Date: 2009-02-25 05:18 pm (UTC)
From: [identity profile] bracknellexile.livejournal.com
Didn't a large chunk of the aid money for Ethiopia in the 80s end up in the government coffers, paying for guns and whisky? Isn't giving then playing into the hands of the warlords?

Agriculture is plentiful at the moment, yes, but we can't fit all of the population in areas where the food is and to get all the food to areas where the food-poor populations are will require an ever-increasing drain on other resources (petroleum, etc). Additionally, by sustaining a starving population, you're contributing to an increase in that population, requiring more sustenance until you reach an over-population point anyway.

Yes, there is lots of food on the planet at the moment, but a sustainable population is not necessarily the same as the maximum population that the food alone could support and whilst it may be the humane thing to do, aspiring to that maximum population may not be the sensible thing for the species.
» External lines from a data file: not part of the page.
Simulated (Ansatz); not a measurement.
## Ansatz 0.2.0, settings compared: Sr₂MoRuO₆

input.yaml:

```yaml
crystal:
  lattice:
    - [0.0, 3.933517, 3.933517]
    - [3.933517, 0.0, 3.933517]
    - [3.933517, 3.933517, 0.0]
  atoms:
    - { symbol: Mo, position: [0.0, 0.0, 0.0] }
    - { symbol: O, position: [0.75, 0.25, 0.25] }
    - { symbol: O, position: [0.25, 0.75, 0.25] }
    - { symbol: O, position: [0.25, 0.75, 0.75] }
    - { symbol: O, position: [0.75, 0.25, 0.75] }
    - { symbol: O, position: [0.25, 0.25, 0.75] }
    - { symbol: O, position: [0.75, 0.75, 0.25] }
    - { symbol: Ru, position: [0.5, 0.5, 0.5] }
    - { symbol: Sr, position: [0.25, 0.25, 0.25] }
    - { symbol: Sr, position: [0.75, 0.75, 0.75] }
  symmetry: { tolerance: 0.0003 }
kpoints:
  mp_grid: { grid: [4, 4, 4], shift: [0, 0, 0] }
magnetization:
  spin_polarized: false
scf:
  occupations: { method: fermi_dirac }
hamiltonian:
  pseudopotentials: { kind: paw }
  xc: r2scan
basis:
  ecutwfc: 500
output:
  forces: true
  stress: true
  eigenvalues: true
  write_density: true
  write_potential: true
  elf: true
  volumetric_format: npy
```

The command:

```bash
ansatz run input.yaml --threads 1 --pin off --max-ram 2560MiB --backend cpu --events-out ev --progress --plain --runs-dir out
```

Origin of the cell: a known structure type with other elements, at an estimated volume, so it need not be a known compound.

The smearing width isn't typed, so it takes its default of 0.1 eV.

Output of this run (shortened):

Date: 2009-02-25 06:39 pm (UTC)
From: [identity profile] anton-p-nym.livejournal.com
If you extend your argument, though, then it becomes far more merciful to bomb the starving and end their misery more quickly and cheaply than sending assistance. (Albeit slightly pricier than doing nothing, admittedly.) And the only assistance the warlords would get from that would be the salvage value of unexploded ordnance... well, that and having their dirty work done for them, but doing nothing also works for them the same way.

Once you start considering Tough Decisions™ you start running into very strange logic.

Your argument is also predicated on a continual increase in population until it reaches its Malthusian maximum, whereas we've seen a dramatic drop in growth in Westernised countries (indeed, below replacement rate) after the post-war Baby Boom. Prosperity (and condoms/The Pill) may be better for limiting population growth than the politics of famine.

-- Steve will also remind folks that very few (if any) predictions made in Ehrlich's [i]The Population Bomb[/i] actually paid out; in scientific terms, the theory's a bust.

Date: 2009-02-25 07:07 pm (UTC)
From: [identity profile] bracknellexile.livejournal.com
Putting the warlords aside for a moment as they seem to be in a win/win situation, I would argue that the cold hard logic is not that strange if you treat it purely as a mathematical exercise in supply, demand, resource consumption and population. Add the moral and emotional viewpoints back in and it gets a lot more complicated :)

I agree with your point about contraception though and I would say that that's the solution. Giving to a charity to feed the starving will decrease the infant mortality rate and increase the average life expectation in the affected area. Unless you change the mentality, education and availability of contraception too, you will just increase the number of people reliant on aid to survive, placing an increasing burden on resources.

Change the mentality of those people so that they don't believe they have to have ten kids to get two to adulthood and, as I said in another comment, you decrease the resources consumed and make the population more sustainable - possibly even self-sustaining in that area eventually. Feed starving people and you create more starving people. Change how the population thinks and breeds and you can create sustainability.

Andy has said that he didn't intend his original question to mean simply averting starvation in the short term but that's precisely what a lot of charities do. Even those working on longer term projects (e.g. clean water in Africa, etc) will still just create an environment that can sustain a few more before the local population outgrows it again and starts to starve.